Linking digital images in Access

M

mark

I am trying to develop a database for digital images. Originally I had
problems getting Access to communicate with an OLE server for jpegs so I
installed Microsoft Photo Editor and solved my initial problem. But I
created a new problem because Photo Editor (now discontinued) cannot support
large images (greater than 32 MB of memory). Can I change the OLE server
that Access is trying to communicate with? Can anyone offer any other
solutions to my problem?
 
L

Larry Linson

Bound OLE frames will use the COM-automation-enabled software that is
registered in the user's system for the image file type embedded in or
linked by the OLE Object. Unless what you have encountered is an OLE rather
than a Photo Editor limitation, simply installing another image processing
software package with the capability you want should reregister. (Just about
every software package on the market assumes that you want _it_ to be
registered for every file type it handles.)

Larry Linson
Microsoft Access MVP
 
M

mark

Thank you for responding Larry. I did remove MS Photo Editor and register a
new OLE server but ended up abandoning the OLE Object approach altogether
when I saw that Access was actually embedding and bloating, rather than
linking, and still could not display large images in the OLE controls.
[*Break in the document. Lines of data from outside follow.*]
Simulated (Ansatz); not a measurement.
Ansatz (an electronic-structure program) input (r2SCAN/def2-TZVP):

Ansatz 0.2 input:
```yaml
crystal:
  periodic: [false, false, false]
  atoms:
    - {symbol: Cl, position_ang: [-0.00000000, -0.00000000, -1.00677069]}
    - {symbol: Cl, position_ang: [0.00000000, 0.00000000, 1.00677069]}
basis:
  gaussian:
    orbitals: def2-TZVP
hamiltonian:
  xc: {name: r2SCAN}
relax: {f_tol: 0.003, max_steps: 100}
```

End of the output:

I tried using code to call the images from their external locations but
ultimately ran into the same problem when Access could still not handle the
larger images in the image control boxes. So far the DBPix 2.0 evaluation
program has been the only work around I have found for this problem of
linking to high-res, high color depth scanned images, and appears to be a
costly and programming-intensive solution.
 
M

mark

I have displayed images of up to about 1MB without problems but I have not
been able to display my largest images of 4.5MB within image control boxes.
It appears to be a problem within the Access (XP/2002) controls. I know the
obvious solution is to re-size the images but I am trying to manage high
resolution photo restoration and retouching projects with alot of associated
custom metadata and this would defeat my purpose.